A content creator is someone who creates entertaining or educational material that is expressed through a medium or channel. And professional content creators go beyond creating and publishing digital content and use that content to build an audience and generate revenue. 

However, sometimes, especially with B2B content, you have too much to create, and so your editorial planning is unfocused and hurried. This leads to generic, uninformed, and uninspired content, and your efforts do not lead to conversions or revenue. 

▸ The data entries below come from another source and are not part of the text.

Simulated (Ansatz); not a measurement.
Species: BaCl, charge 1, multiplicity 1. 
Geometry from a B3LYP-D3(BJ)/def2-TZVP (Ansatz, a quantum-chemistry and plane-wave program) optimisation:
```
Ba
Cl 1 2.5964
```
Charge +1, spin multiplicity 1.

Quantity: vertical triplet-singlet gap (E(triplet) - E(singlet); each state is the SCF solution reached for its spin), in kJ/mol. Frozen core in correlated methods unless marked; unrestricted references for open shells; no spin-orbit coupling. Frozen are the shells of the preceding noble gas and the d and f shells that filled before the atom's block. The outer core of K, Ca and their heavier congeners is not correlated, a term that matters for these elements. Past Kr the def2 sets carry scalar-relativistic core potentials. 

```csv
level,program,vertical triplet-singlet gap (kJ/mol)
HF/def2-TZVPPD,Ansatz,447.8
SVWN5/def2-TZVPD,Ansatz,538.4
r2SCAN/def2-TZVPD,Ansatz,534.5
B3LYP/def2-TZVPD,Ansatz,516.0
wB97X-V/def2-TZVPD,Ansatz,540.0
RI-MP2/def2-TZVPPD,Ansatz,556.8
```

In this episode of Notorious Thought Leader, our host Erin Balsa welcomes Brooklin Nash, the co-founder of Beam, a content creation agency. Brooklin explains how Beam can keep your B2B content interesting and help you sell. Brooklin and Erin discuss thought leadership, creating good content, and what can help you shape your messaging.

Guest Profile


Key Insights

Episode Highlights

Creating a Category vs. Selling Into an Existing Category

“If you’re creating a category, it starts more organically, and I don’t mean search; I mean those partnerships and conversations and social posts that need to happen before you start creating long-form guides and deep-dive articles and things like that. Just take the time to talk to others in your space, engage with folks on social, and look for those organic opportunities to validate your message. Dig deeper into what people are talking about, what people want to know about, and then that would inform what you create moving forward.

If you’re selling into an existing category, it’s more about not taking a contrary stance but trying to get into the elements of the category that folks don’t often cover because they’re still up here at the 5,000-foot level.”

Starting Beam

“What Becca — my wife — and I kept coming back to is, ‘We’ve been writing for nearly nine years. We know how to do it well, it’s still enjoyable to us, but are we learning anything new by creating the same content for clients?’ So we wanted to shift two things. One, we wanted to shift the focus of what content we create for clients, which is part of the rebrand and the launch in June. And honestly, we wanted to learn new things that we hadn’t done before. We wanted to learn what it looks like to build a project management system, what it looks like to bring on new hires and build a team and create a ‘company culture,’ which sounds a little silly because there are four of us right now, but soon to be five. But that part has been a lot of fun and learning all the things that we hadn’t done before because we had been all in on content production.”

Most B2B Content Is Boring

“There’s an issue with SEO articles on supposedly a specific topic starting at the broadest possible level. You’re looking at how to change the carburetor in your Ford, and it’s starting with ‘What is an automobile?’ — like the B2B equivalent of that often. And that’s not to say lots of folks don’t do SEO well; it leads to the lowest common denominator where the number one goal is to rank on the first page. But I started looking into it, and often, even if you’re on the first page and getting traffic, bounce rates can be really high, the conversion rate can be really low, and you’re not actually seeing all that much ROI from that type of content. 

So, what we wanted to do was fill that middle of the funnel — that education phase — where, okay, people land on your site from LinkedIn or from organic search or a paid ad or whatever; what’s the next step to educate them in the buying process? And B2B content can be boring because brands will skip that step. They’ll go from organic or paid or whatever the channel is to the CTA and driving them into the sales conversations rather than recognizing the need to fill that education gap in the middle and what input you need to do that.”

Interviewing External SMEs Helps Shape Your Messaging

“Even internally, if you’re dealing with a large enough company. That’s why we started doing a month of onboarding, where we interview at least five or six people internally, and ideally as spread out across the company as possible. So we’ll talk to an AE about what their sales conversations look like; we’ll talk to the CTL about their product, the whole gamut, to get all these perspectives. You probably wouldn’t be surprised at how often discrepancies come up in those calls. 

This was a while ago, but we were onboarding the client, and we were talking to the two co-founders — one was a technical co-founder and the CTO, and one was the CEO. And we were on separate calls with them, and they were saying two completely different things about the same topic. So then, in a follow-up, I was like, ‘What are we going with here because you’re saying different things? We need to land on what the narrative is and what makes sense.’ So that comes up a lot more often than maybe a lot of marketers would expect.”